Mr. Speaker, I would like to take a moment to express my condolences to the minister on her cousin's death, her cousin's femicide, if I understood correctly.
We will never forget these women: Geneviève Bergeron, Hélène Colgan, Nathalie Croteau, Barbara Daigneault, Anne-Marie Edward, Maud Haviernick, Barbara Klucznik-Widajewicz, Maryse Laganière, Maryse Leclair, Anne-Marie Lemay, Sonia Pelletier, Michèle Richard, Annie St-Arneault and Annie Turcotte. Thousands of us have their names etched in our hearts. Thousands, tens of thousands, hundreds of thousands or perhaps even millions of us carry their names with us. We accept the responsibility that comes with remembering them.
I see before us their friend and colleague, who is now an MP. Although she and I do not always agree, she knows that we share the same aspirations for women. She knows that we are allies in the fight that she has been waging for over 30 years. After all these years, the women who were taken from us on December 6, 1989, continue to unite Quebeckers who want to see an end to misogyny and violence against women. They have become our guiding light when we no longer know which way to turn.
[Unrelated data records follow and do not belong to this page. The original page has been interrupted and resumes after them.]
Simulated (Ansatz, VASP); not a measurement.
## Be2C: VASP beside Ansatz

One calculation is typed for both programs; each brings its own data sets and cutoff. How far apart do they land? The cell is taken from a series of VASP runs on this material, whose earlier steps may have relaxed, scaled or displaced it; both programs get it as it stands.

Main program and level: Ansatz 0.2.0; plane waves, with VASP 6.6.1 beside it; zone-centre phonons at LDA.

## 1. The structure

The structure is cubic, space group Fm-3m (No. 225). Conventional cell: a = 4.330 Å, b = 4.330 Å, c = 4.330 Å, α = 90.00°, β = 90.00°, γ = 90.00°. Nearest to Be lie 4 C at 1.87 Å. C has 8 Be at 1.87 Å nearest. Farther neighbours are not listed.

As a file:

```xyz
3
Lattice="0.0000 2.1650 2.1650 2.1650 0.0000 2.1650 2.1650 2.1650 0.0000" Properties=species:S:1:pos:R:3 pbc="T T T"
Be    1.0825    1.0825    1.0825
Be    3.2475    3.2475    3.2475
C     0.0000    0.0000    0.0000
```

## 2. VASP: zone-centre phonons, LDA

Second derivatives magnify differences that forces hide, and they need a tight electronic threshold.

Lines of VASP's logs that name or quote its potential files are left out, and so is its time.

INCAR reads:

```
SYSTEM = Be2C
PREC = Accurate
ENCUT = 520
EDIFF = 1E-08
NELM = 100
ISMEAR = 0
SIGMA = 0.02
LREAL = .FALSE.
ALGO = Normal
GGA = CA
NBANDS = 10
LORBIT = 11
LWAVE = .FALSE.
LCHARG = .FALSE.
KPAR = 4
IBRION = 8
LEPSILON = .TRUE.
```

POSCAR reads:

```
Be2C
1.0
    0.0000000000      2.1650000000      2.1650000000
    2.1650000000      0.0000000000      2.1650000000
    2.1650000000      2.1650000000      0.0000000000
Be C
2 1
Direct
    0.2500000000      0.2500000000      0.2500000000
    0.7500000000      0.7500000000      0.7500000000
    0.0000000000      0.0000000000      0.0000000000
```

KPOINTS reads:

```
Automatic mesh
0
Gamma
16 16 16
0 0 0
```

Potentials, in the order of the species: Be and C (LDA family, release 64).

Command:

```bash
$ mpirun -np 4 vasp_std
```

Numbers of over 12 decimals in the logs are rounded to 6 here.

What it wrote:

We have made some progress on their behalf. Despite their memory, we have suffered some setbacks and bitter defeats, but we are staying the course. We think of them when we see women in Quebec succeed. We think about the path that these pioneers chose to take, and we see other young women taking that same path. We are so proud, as we know they would have been. We can only be grateful to them.
However, they need to know that things are far from perfect. They need to know that their memory also instills in us a duty to be outraged, perhaps too often. We are outraged, and we still rise up in anger today on their behalf.
When the firearms registry is abolished; when the assault-style weapon buyback program is met with ire; when one, ten, a thousand women are murdered because they are women; when our sisters are beaten, raped, assaulted, bruised and broken because they are women; when some give up and stop fighting; when some remain impassive in the face of violence against women; when the word “feminist” is rejected as though it has a pejorative connotation; when people move on to other matters and grow tired of hearing about these women; when their names are eroded by time and indifference, then, yes, of course we rise up, indignant.
Their names are forever etched on our hearts, and those same hearts are filled with anger. However, it is not the kind of anger that immobilizes us; it has been driving us to action for 36 years. It awakens our senses and pushes us to act.
These women, like me, understand human nature, and they know, as I do, that we will never be able to completely eradicate violence.
We are striving to contain limit it. We can restrict it, constrain it, condemn it. We can all work together to make women's lives safer, more pleasant, more beautiful. A woman who knows she is in danger is not a free woman. The fight we are waging for them and on their behalf is the fight for women's liberation.
This fight is not over. We are keeping up the fight for them too: Geneviève Bergeron, Hélène Colgan, Nathalie Croteau, Barbara Daigneault, Maud Haviernick, Barbara Klucznik-Widajewicz, Maryse Laganière, Maryse Leclair, Anne-Marie Lemay, Sonia Pelletier, Michèle Richard, Annie St-Arneault, Annie Turcotte.
We will not forget these girls. Thousands of us have their names etched in our hearts. Thousands, tens of thousands, hundreds of thousands, perhaps millions of us carry their names with us. Thousands of us continue the fight.